All of this means that for a lot of people playing the games, you end up treating Pokémon as tools to be used and discarded when no longer useful more in Black and White than in any other main series games. Maybe that was intentional, on some level. Maybe in some backhanded way, the game pushing the player to consider their treatment of their Pokémon by encouraging you to treat them disposable by throwing a bunch of trash mons at you throughout the early game was on purpose. “See? You’re acting just like the villains say you do. Doesn’t that make you feel some way?” Yes, frustrated and annoyed because I play Pokémon the same reason anyone does: Because I love these weird and adorable little creatures and I want to fantasize about being friends with pet kami, who wouldn’t? And I can’t do that because my adorable little Purrloin is useless in battle even as a Liepard unless I bore myself to tears grinding it to make it overleveled. I wish I could face the endgame with that sneaky little rascal, but fainting from two tackles is not my idea of a good time.
I can only imagine the meetings that made that happen. What thought process went into those decisions? How were they made? What balance choices came out of the design decision to have only new Pokémon up until the post-game?
Generation V was the last time Pokémon experimented so boldly with such big decisions in a main series game. It was creative with its formula in ways we haven’t truly seen since. As a franchise, it was feeling its age, and when you feel stuck in a rut trying something new and different without knowing how it will work out matters. You can’t escape stagnation without bold uncertain action, aka experimentation. But experiments are, well, experimental. Sometimes they succeed, sometimes they fail. But they are always – if you pay attention – worth learning from.
You can’t know the extent of your grasp unless you push your reach. If you don’t try something new, bold, and different with the formula, how can you learn just how much reality limits or doesn’t limit your ideals? I think it’s worth noting that Uranus is in aspect with Saturn for a chunk of his upcoming time in Pisces, and Uranus is the planet that rules bold experimentation like this.

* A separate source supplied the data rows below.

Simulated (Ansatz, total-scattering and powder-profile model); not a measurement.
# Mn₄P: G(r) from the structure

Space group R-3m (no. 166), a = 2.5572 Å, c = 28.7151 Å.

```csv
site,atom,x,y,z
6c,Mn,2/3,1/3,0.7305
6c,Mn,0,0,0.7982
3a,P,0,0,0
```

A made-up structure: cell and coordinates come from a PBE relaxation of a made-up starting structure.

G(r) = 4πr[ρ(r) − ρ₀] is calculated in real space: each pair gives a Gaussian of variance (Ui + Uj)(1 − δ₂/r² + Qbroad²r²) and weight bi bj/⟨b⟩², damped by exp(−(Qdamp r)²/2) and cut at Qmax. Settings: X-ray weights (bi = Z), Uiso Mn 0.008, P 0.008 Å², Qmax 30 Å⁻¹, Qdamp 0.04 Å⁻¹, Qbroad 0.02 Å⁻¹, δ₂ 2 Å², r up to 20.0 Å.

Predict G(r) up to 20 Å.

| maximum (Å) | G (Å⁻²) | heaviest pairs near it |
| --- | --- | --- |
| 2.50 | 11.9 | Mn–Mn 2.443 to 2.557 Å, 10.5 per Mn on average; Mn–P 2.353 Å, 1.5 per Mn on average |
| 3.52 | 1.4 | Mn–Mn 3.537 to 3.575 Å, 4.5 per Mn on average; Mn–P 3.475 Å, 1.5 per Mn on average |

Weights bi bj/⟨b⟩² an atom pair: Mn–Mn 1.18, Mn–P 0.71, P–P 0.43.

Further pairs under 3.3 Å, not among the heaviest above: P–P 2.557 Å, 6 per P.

Pokémon Black and White were released on September 18th, 2010. Jupiter and Uranus were together at the tail end of Pisces – Jupiter augmenting and pushing forth the bold, experimental quality of Uranus. And Saturn was in early Libra, meaning its development process over the previous few years happened during his time in Virgo. Virgo is the sign opposite to Pisces, meaning the themes of Pokémon‘s Saturn return were previewed and foreshadowed during that time. Whatever happens during your Saturn return echoes things that happened when Saturn was in the sign opposite it – roughly age 14-15 or so, the early stages of adolescence. The growing pains at this age are often the awkward, imperfect results of one’s awkward, imperfect efforts to mature. It’s one’s early attempts at growing up, failures and successes alike.
The themes echo more often than the literal events. During my Saturn opposition, I went from a middle school of about 100 students to a high school of over 1000. During my Saturn return, I went from being known in my small, local community of astrologers and readers to being known on a much bigger stage among many more people. The repetition of the theme of “how do I deal with heightened visibility” was apparent, even if it was a very different stage that suddenly got much larger.
With Saturn now in Pisces, the key phase of development for the remakes can be assumed to be underway. Partly because this is the pattern and formula they’ve established. Generation 8 had remakes of Pokémon Diamond and Pearl, Generation 9 therefore must have remakes of Black and White. Every 2-3 years, like clockwork, in mid-November. If the pattern continues as is, two years after Scarlet and Violent we will get the release of Pokémon Perfect Black and Ideal White or however they end up named, around the time Pokémon‘s Saturn return is exact – a point in the two-and-a-half-year phase where Saturn is closest to where it was in the birth chart, coinciding with a climax of the return’s themes.
This look back at its past is needed. Making the time and effort to dive deep into one’s embarrassing teenage rebellion isn’t fun for anybody. But Pokémon, as a franchise, is Alder – it’s reached the top and has to keep going, but is struggling to remember why. Everything the series represents and tries to be is weighed down and limited by the cold hard facts of reality – production budgets, massive and ever-expanding scope, industry standards, a console with specs far below its competitors – and the expectations are high. Pokémon is in an identity crisis – it can’t be all things to all people, and has to choose who to be. The timing for an honest reckoning with its past – with what it took to make a game that literally had you interact with a dream world – is more perfect than ever. Because of course it is. Astrology is how we map the territory of time to navigate our way through it. Whether we are cognizant of astrology or not, we walk the territory of time regardless. And you can find your way or lose it, flow with the river or flounder your way upstream.
I hope Pokémon navigates these murky (Saturn) waters (Pisces) well. I hope they learn from their past, embrace what’s there to take with them into the future, and continue to make games beloved by all. I want to see my favorite franchise grow, to see it succeed, to keep playing Pokémon games into my old age. I hope the company takes away from this that it’s good to reach far enough to meet the end of your grasp, to make games that try something new, something different, something more grownup. This is the biggest mirror into the soul anyone could be confronted with. I hope they grow. I hope they learn.
May we all pass through the transit of Saturn in Pisces with a more nuanced, mature understanding of how to balance our truths with our ideals.